With good weather on Saturday afternoon, Warren Jankowski, wife Pip, daughter Sophia 4, and son Henry 7, headed across to the West Channel from Queenscliff where, fishing on the drift, they caught four flathead and six squid.
Anchoring up nearby, and sacrificing one of their squid for bait in the hope of a bigger catch, it soon became clear that young Henry needed assistance to bring in the fish he’d hooked, which eventually turned out to be a hefty gummy shark; an exciting event for all.
Corio Bay/Bellarine Peninsula
Never shy about revealing the location of their late night snapper vigils on Corio Bay’s outer harbour, Andrew Phillips and George Uranus had seen very few boats out at night.
However, their arrival at the Clifton Springs boat ramp at around 1.00 am on Sunday, revealed several trailers in the parking lot, and – judging by the clearly visible anchor lights on their approach to “ground zero” – they had company.
The pair caught a snapper each – one of 4.2 kg and the other weighing 5 kg – using silver whiting for bait, before heading back to the ramp at about 5.00 am. If any others were successful, they certainly weren’t telling.
Fishing the Dell off Clifton Springs, after many a move early last week without finding a decent fish, Andrew Johnson finally took a bag limit catch on strips of squid, and – with a squid jig suspended just above the bottom – picked up a half dozen of those as well.
However, fortunes do change, for on Friday, he tried again with son Daniel, but – probably due to the discoloured water from the rain – they struggled to pick up a fish.
Mike Windsor of Clifton Springs Boat Hire reports that anglers’ bags have included some respectable pinkie snapper of late. They’ve been a welcome sign said Mike, along with the flounder being speared in significant number by folk wading the shallows at night.

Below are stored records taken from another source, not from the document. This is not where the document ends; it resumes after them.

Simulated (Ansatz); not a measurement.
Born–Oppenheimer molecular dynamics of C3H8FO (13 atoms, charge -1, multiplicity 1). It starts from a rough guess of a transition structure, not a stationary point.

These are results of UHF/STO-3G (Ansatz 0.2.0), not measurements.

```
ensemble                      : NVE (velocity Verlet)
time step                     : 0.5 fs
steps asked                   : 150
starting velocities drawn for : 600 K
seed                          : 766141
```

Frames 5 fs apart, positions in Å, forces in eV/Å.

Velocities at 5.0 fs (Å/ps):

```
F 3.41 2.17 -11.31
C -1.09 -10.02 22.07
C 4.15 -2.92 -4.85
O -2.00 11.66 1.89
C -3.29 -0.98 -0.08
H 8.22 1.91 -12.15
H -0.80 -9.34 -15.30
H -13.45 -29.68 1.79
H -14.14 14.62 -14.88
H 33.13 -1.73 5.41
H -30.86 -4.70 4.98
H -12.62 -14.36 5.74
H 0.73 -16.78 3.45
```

Rod Ludlow of Beachlea Boat Hire at Indented Head reports that squid remain the main catch, but some good catches of pinkie snapper and whiting have also been taken. Among the successful anglers on the whiting was David Mossop with bag of fish to 44 cm.
Adam Nikolovski and Renae Ciuffetelli made an early start off St Leonards over the weekend, and were on the drift for squid by first light: Successfully as it turned out for they soon had enough squid for the table, and for bait.
Taking a run into deeper water, and baiting up with some of their freshly caught squid, they added a 5 kg gummy shark to their bag. Fishing nearby was friend Nick Tsavaris, who caught two gummy sharks, each about the same size as Adam’s.
Fishing offshore from Port Phillip Heads in 40 metres of water, the salmon fillet that Andrew Habgood had out for bait under a balloon produced a mako shark of about 20 kg.
Also in 40 metres of water, but off Torquay, Kevin and Jeremy McLoughlin were catching any amount of slimy mackerel, and put one out on a 10 kg outfit.
Whatever took the bait had Jeremy in action for more than an hour and a half, but when they sighted the protagonist, a bronze whaler over 250 kg, they ceased the engagement.
Trevor Holmes of Victorian Inland Charters, reports fishing Lake Fyans with Luis Elgueta and his son Luis Junior on Saturday, with small redfin the main catch.
However, the sight of a good size brown trout taking a moth from the surface nearby prompted the presentation of a mudeye under a bubble float with young Luis on strike. And the strike saw Luis catch his first brown trout; a 54 cm beauty of about 2 kg.
John Clements of the Lake Purrumbete Holiday Park reports that members of the Lake Purrumbete Angling Club fished Lake Bullen Merri where the largest fish, a chinook salmon of 1.7 kg, was taken by Rob Helms. Steven Hille and Russell Pickett took up the slack with a mixed bag of both brown and rainbow trout, and a chinook salmon of 1.5 kg. These were taken on various lures trolled behind downriggers.
John fished Lake Purrumbete with his brother in law, Neville Mangan from Swan Hill at the weekend, for a total catch of 30 redfin to 1 kg using minnow for bait.
Geoff, how do you work out the tides for Barwon Heads? On Sunday it was supposed to be low at 3.20 but it just kept running out for ages after that: Can you clear this up for me?
Peter; I suggest that the predicted times of high and low water at the Barwon Heads Bridge, would not have been adjusted to daylight saving, nor would they have related to either high or low slack water; events that most folk regard as high or low tide.
Adjusted for daylight saving, the predicted time of low water at the Barwon Heads Bridge would have been 4.20 pm. However, the time of low slack water is – depending on the amount of fresh water coming downstream – usually two hours later than that, and later still if the amount of downstream fresh is greater than usual. Typically, you would add yet another hour to the Bridge time for the Sheepwash, and at least another hour for the mouth of Lake Connewarre upstream.